My twelve images do, I believe, fulfil the brief, with enough range and variety to show the character of Holmfirth & its people and sufficient scope for a selection of twelve images to illustrate an ‘intelligent, thoughtful’ article in a travel magazine.
· There is variety in terms of subject, scale and type. I think there might, on reflection, have been more ‘detail’ type images but, as indicated in the notes, some do offer scope for cropping.
· There is, I think, a good range of signs and indicators as to the nature of Holmfirth & the people that one encounters – not a comprehensive range necessarily, but then that would be very difficult to achieve in any circumstances.
· Some of the characteristics I came up with in my planning, those that I particularly wanted to demonstrate, were rugged, busy, rather quirky, complicated, quite eclectic; and my images have a sort of ‘no frills’ feel about them, which fits with those characteristics. My meaning here is that they don’t show a great deal of creativity in, for example, use of focus and focal length, camera angle, etc but this, for me, is a natural reaction to a rugged, no-nonsense, Pennine town.

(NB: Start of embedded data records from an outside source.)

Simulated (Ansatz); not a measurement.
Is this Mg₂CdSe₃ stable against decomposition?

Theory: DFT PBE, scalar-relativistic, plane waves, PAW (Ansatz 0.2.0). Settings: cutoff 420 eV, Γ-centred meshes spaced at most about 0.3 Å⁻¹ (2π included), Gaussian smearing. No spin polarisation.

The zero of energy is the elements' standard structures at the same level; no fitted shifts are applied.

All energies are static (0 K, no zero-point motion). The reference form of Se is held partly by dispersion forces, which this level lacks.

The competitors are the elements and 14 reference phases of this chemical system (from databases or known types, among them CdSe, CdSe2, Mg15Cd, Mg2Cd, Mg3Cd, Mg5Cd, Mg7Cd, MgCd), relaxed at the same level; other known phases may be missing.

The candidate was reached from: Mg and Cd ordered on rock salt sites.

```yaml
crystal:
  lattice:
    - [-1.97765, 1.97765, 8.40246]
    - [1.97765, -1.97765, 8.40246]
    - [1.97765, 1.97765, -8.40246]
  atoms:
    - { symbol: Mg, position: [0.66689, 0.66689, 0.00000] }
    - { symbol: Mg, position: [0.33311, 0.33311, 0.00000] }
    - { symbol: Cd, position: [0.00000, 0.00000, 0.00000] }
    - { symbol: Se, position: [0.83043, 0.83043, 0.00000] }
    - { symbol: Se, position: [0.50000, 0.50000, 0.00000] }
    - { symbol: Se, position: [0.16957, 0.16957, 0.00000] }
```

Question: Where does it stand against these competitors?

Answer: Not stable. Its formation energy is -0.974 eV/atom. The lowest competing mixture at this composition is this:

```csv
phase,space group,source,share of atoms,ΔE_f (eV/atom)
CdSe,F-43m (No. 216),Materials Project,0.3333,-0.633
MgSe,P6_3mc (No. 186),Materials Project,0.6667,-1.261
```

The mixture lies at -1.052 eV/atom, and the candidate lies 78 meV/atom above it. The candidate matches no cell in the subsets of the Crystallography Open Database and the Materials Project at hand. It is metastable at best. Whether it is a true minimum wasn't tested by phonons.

· Despite the variety of subject and style, I feel that they hang together successfully, and it is possibly the common theme of stone and stone buildings that supplies a visual link throughout.
· If there is one characteristic from my list above that could perhaps have been illustrated more effectively it would be the ‘busy’ nature of Holmfirth. It is there, in one or two, but there might have been ‘people on the move’ type images that would have given another dimension.
· There are some aspects of the town that have not been illustrated. Holmfirth has a historic link with cinema – both production and showing – which doesn’t appear; but I think a more important one is the river. Water has been significant as a driver of the industrial revolution, as a source of destruction & death (three floods), and as a characteristic of the towns visual attraction today. Water appears in one image, but there might have been more.
· One positive worth mentioning is that people appear in nine of the twelve images selected, which is genuine progress for me and a direct reflection of the way my photography has developed during this course. And I have already referred to the specific progress in creating arranged, posed portraits.
· I wonder whether a picture editor would feel that there were enough eye-catching images; maybe the choice of ‘openers’ is limited to just two or three – perhaps relates to my comment above about use of creative techniques.
· In reflecting on the series, I find myself making a comparison with some work that has featured a few times in my blog discussions – the ‘From Back Home’ works of Anders Petersen & J H Engstrom. My blog of 23rd March 2011 contains some thoughts on this work and the reason I mention it here is that the series is all about a ‘place’ that is familiar to both of them. In their case, they were producing a personal piece of work, reflecting an emotional expression of the part of Sweden in which they both grew up. The key word I want to bring up is in that sentence – ‘emotional’. I don’t think there is much sign of an emotional response in my images of Holmfirth. The series reflects more of an objective, stand back and observe attitude. That is, perhaps, appropriate for a magazine article, but could be a legitimate criticism of the series from an aesthetic or creative viewpoint. As a general observation, and one I have made elsewhere, I think ‘emotion’ is often lacking in the work I produce – something to be aware of and to reflect on again.
This has been an interesting and useful exercise in which I think that I have successfully planned my approach around a brief; effectively moved forward in terms of my photography of people, including people aware and involved with the process; implemented the planning quite successfully; and produced a competent and workable set of images in the context of the assignment.